The dystopian science fiction film has become a little too familiar.
For membership in the pantheon of iconic, climactic movie lines, you’ll find a few obvious contenders, like Rhett Butler’s “Frankly, my dear, I don’t give a damn” and Rick Blaine’s “Louis, I think this is the beginning of a beautiful friendship.” But few can match Charlton Heston’s immortal warning at the end of a film released fifty years ago, Soylent Green. (If you know it already, or even if you don’t . . . read on!)
Soylent Green takes place in a dystopian 2022 (ouch!) where the wealthy hoard most of the resources and the poor are in a terrible state of food scarcity. It’s so hopeless that people can check out permanently at their local euthanasia center. In the midst of this, police detective Richard Thorn begins to tug on the threads of a vast, horrifying conspiracy. The film had its roots in the 1966 novel Make Room! Make Room! by Harry Harrison. Throughout his long career, Harrison would become a beloved figure in the science fiction community. Perhaps best known as the writer of two popular series of humorous SF novels (Bill, the Galactic Hero and The Stainless Steel Rat), Harrison also earned many fans for his 1950s/1960s run as the primary writer of the newspaper comic strip Flash Gordon. Make Room!, however, showed his serious side. The novel was originally serialized in Britain’s Impulse magazine and dealt with two very real concerns: overpopulation and scarce resources being hoarded by the wealthy.

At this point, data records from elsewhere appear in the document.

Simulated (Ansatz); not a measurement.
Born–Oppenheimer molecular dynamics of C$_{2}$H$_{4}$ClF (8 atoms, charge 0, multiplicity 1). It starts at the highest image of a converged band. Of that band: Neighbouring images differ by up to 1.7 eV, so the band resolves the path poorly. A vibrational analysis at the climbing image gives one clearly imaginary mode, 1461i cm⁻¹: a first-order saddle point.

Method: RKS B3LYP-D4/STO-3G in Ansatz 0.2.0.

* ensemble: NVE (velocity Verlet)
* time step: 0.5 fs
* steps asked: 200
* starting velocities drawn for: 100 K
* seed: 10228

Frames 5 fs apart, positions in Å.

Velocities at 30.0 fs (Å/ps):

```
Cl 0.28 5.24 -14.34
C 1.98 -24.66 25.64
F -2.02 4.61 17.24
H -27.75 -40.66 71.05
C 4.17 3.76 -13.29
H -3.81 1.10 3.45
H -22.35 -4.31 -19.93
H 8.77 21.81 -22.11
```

In writing Make Room! Make Room!, Harrison joined a lineage of writers who had dealt with ecological and environmental concerns. Though themes of nature and preservation went back even earlier than 19th century thought leaders like Emerson and Thoreau, a real movement surrounding those ideas grew rapidly in the 1960s. One of the catalysts was Rachel Carson’s seminal 1962 work, Silent Spring. The book decried the use of pesticides and had several lasting effects, including the banning of DDT and ultimately the creation of the Environmental Protection Agency (as proposed by then-president Richard Nixon in 1970). That movement also brought new attention to older works like Mary Shelley’s 1826 post-plague novel The Last Man and George Rippey Stewart’s 1949 work, Earth Abides (which was a major inspiration for Stephen King’s The Stand); both books reflected changes to the environment that followed a drastic population loss.
In the wake of Silent Spring, science fiction experienced a surge of new work expressing environmental concerns. Whereas earlier works like 1954’s Them! and Godzilla referenced the dangers that radiation could pose, a number of pieces in the ’60s and after put their ecological messages front and center. Among those were Frank Herbert’s 1965 classic Dune, the 1972 film Silent Running (which directly addressed deforestation and the problems it posed to the planet), and, of course, Make Room! Make Room! When MGM was making their deal with Harrison for the rights to the book, they essentially boxed him out of creative control in a way that he was not aware of at the time; according to writer Jeff Stafford at Turner Classic Movies, this left Harrison “fifty percent” pleased with the final outcome of the film.
The eventual film adaptation from screenwriter Stanley R. Greenberg and director Richard Fleischer shared many of the themes of the book, and even some events and character similarities, but it is, like many page-to-screen transitions, quite different. Fleischer, who had juggled crime and sci-fi in his career with films like Compulsion and Fantastic Voyage, ably merged the two as Heston’s Richard Thorn discovers a vast conspiracy involving murder and corporate secrets in the near future. The poor largely subsist on wafers branded as Soylent Red, Soylent Yellow, and Solyent Green. Near the end, Thorn discovers the horrible truth. Since the ocean’s plankton is dying off, Soylent Corporation is actually making Soylent Green from . . . well, we’ll let Mr. Heston tell you.
Classic Soylent Green scene…
While it echoes the earlier “To Serve Man! It’s a cookbook!” from the 24th episode of The Twilight Zone’s third season, the intent here is much different. “To Serve Man” positions humans as unwitting victims of a predatory alien race that promised utopia. Here, the poor are victims of an ultra-wealthy class who hoard resources to the point that the needy are basically forced to consume themselves. That kind of crushing darkness is a staple in dystopian fiction, but Soylent Green really drives home that horror.
The film received mixed reviews from conventional critical circles, but in the science-fiction community, it was lavished with praise. It took Best Science Fiction Film of the Year from both the Saturn Awards and the Academy of Science Fiction, Fantasy, and Horror Films. It was nominated for a Hugo for Best Film of the Year, and took screenplay honors from both the Academy of Science Fiction, Fantasy, and Horror Films and the Nebula Awards. Heston’s line “Soylent Green is people!” became iconic.
Today, Soylent Green is considered a classic example of dystopian sci-fi cinema, although it’s not as widely seen as such ’70s cousins as Logan’s Run. It’s possibly most famous for Heston’s climactic lines, which has (rather strangely) even been quoted for humorous effect in other films and on Saturday Night Live. But when you consider a modern world where income inequality is on the rise, the central ideas of Soylent Green may not seem humorous, but rather unsettlingly familiar.